On my morning commute last week I decided to dip into a bit of 18th-century philosophy: Hume’s fork, Kant’s Critique of Pure Reason. Then I veered off into some physics: Newton’s law of universal gravitation, Einstein’s theory of general relativity. But what’s even more remarkable than my geekiness is the fact that I did all this on my smartphone. The articles were on Wikipedia. And I started out not with a planned reading list but with Google.
In those ancient days before smartphones, wifi on public transport, and, of course, the internet, I would have needed to go to a library to read up on such an eclectic range of topics. Or I would have needed to carry a number of books around with me, carefully selected before leaving the house. We all know that digital technologies have changed our lives over the past decade. But what is harder to pin down is how much this benefit is worth to us economically.

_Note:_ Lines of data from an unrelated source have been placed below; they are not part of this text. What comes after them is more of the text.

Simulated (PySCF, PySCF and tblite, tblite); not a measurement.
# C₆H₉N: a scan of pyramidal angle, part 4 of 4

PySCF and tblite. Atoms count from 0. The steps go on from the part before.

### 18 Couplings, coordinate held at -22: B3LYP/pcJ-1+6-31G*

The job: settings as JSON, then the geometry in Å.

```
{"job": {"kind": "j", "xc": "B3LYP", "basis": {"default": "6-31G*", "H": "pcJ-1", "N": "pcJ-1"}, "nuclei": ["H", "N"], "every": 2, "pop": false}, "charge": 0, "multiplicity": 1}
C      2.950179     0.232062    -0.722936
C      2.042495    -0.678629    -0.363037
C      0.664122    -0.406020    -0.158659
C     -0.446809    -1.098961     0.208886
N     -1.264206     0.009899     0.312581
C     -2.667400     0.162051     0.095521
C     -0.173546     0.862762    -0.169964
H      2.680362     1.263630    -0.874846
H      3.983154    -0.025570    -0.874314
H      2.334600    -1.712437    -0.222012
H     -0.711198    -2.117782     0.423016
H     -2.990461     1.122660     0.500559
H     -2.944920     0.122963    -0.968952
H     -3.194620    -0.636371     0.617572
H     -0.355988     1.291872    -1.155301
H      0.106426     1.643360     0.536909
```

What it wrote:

Leaving aside for a moment the issue of advertising and our personal data, there is no upfront charge to use a search engine like Google. Wikipedia is, of course, a public resource. But this means there is no price tag for economists to use in order to impute the value we all derive from such new services.
But that doesn’t mean economists have given up on estimating it. In 2010 Yan Chen from the University of Michigan conducted an experiment to see how much time people save through searching for information online relative to the older methods. She found that the average online search time for a given task is seven minutes, versus 22 minutes for the offline search. We should perhaps take the research with a pinch of salt given that it was partly funded by a Google research grant. Yet there seems little reason to doubt the basic result that online search is around three times quicker than the older methods. When was the last time you went to the library, or opened an old-fashioned dictionary to look up a word’s spelling?
So how does that help us to value such services? Time is money. To get a very rough estimate of the value of your time consider how much you get paid per hour. Now consider how much time a day you spend searching online for information. Multiply the time spent searching by your hourly pay rate. Now double it. That’s a rough estimate of how much online search engines benefit you financially. Or, if you’re searching of information as part of your job, that’s how much the technology benefits your employer by making you more productive.
But let’s think about it from another perspective. Google saves us time. But is there not value from spending longer on the internet sometimes too? Think of time on social media catching up with friends and family. Erik Brynjolfsson of MIT conducted a survey in which Americans were asked how much they would have to be paid not to use the internet for a month. From these results he and colleagues were able to derive a rough estimate of how much value individuals derive from various online services. The value of social media – the likes of Facebook, Instagram and Snapchat – for Americans in 2017 was put at $322 a year. The value of search engines was put at a whopping $17,500.
Brynjolfsson presented his results at an Office for National Statistics conference about measuring the economy last week, hosted by the Bank of England. He argued that such benefits for consumers from the new digital economy are being missed in the national accounts of countries like the US and the UK – and that statisticians should consider using work like his to incorporate them. It wouldn’t be a trivial adjustment. Brynjolfsson’s figures suggest free sites added around $ 100bn a year to the US economy between 2007 and 2011, around 0.75 per cent of GDP.
Speaking at the same conference was Hal Varian, Google’s in-house economic guru. Varian made a point about free cloud storage for digital photos, offered by firms like his employer. How much is this service worth? Well, he noted that Kodak used to say that people would rush into a burning home for three reasons – to retrieve family members, pets and, finally, photo albums. Again, the fact this claim came from a photography company might detract a bit from its credibility. But it rings true. The implication of the fact that many people would be willing to risk their very lives for their photos implies the digital photo revolution has an implicit financial value to people – and a significant one.
So should statisticians be making substantial adjustments to their national accounts as Brynjolfsson, Varian and many others suggest, in order to capture the undeniable value to consumers of new free online services? Aren’t we underestimating an important area of economic growth by our failure to do this? There are reasons to be a bit cautious. First, as mentioned earlier, there is a question mark over whether we actually should regard all these services as free given some of these firms run a business model in which they sell our personal data to advertisers. Wikipedia might be a nonprofit, but Google and Facebook most certainly are not.
Second, there are many other goods beyond the digital realm that people value – and which one could attempt to measure through surveys – which do not enter the national accounts. Consider clean air, or friendship, or political freedom. How much would we pay not to choke on smog? How much would we pay to be free of the fear of being locked up by a repressive regime? Perhaps the problem is less that official measures such as GDP are not fit for purpose in the digital age but that, in the digital age, we place too much weight on GDP as an indicator of our changing quality of life.